Fight fans were expecting a knockout in this fight, as a young challenger that had stopped every opponent but one and was facing a champion already known for his devastating power. This event was sold out with an announced attendance of 7,500.

Yarde entered the ring first to a muted pop, while Kovalev entered second and was warmly greeted by the crowd. Kovalev had Buddy McGirt in his corner.

The openin round was a little slow, but both boxers appeared to be in good shape and were gauging their distance with jabs and check left hooks. Yarde had some success with his counter left hooks, but neither had any notable offense.
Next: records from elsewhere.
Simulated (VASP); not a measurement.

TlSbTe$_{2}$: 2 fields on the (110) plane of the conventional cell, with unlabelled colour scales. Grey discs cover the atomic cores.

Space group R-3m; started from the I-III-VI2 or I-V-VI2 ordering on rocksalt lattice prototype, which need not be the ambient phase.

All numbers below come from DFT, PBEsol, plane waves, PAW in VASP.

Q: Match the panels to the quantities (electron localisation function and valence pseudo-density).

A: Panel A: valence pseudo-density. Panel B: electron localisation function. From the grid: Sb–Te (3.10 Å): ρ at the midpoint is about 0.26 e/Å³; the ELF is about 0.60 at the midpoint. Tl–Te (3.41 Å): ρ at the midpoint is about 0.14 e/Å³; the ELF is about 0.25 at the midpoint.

Kovalev began to land his jabs at a higher rate in the second and third rounds, but didn’t have Yarde hurt at any point. Kovalev had a strong fourth round and was landing some power punches and began to wake up the crowd.

Kovalev’s jabs were snapping the head of Yarde in the fifth round, and had outlanded him 42 to 14 jabs by this point. Kovalev continued to walk down Yarde in the sixth round, who at one point spit out his mouthpiece as he was visibly tiring.

Yarde was able to land a few good shots in the sixth and seventh rounds, but he opened himself up to Kovalev’s more accurate counter punches whenever he opened up and took a risk. Yarde’s body work did appear to hurt Kovalev in the seventh round.

Yarde pressed forward in the eighth round and was landing to the body and head of Kovalev. Kovalev was warned by the referee to stop pushing with his elbow, and both boxers landed good punches during some fierce exchanges. However, Yarde appeared to be comfortable with handling the power of Kovalev and had him hurt bad with a hard right hand. Kovalev was back peddling for the remainder of the round and struggled to stay up, but was able to survive the round.

Kovalev was badly hurt in the eighth, but came back strong in the ninth round with accurate combinations in the middle of the ring that swung momentum back in his favor.

Kovalev pummeled Yarde from ring post to ring post in the tenth round and had Yarde covering up most of the time. Yarde likely needed a stoppage in the final two rounds to win the fight, and he went after Kovalev to try to get that win. But a vicious straight left jab from Kovalev sent Yarde crashing to the mat and unable to get up to his feet.

Sergey Kovalev wins by TKO at 2:04 of the eleventh round.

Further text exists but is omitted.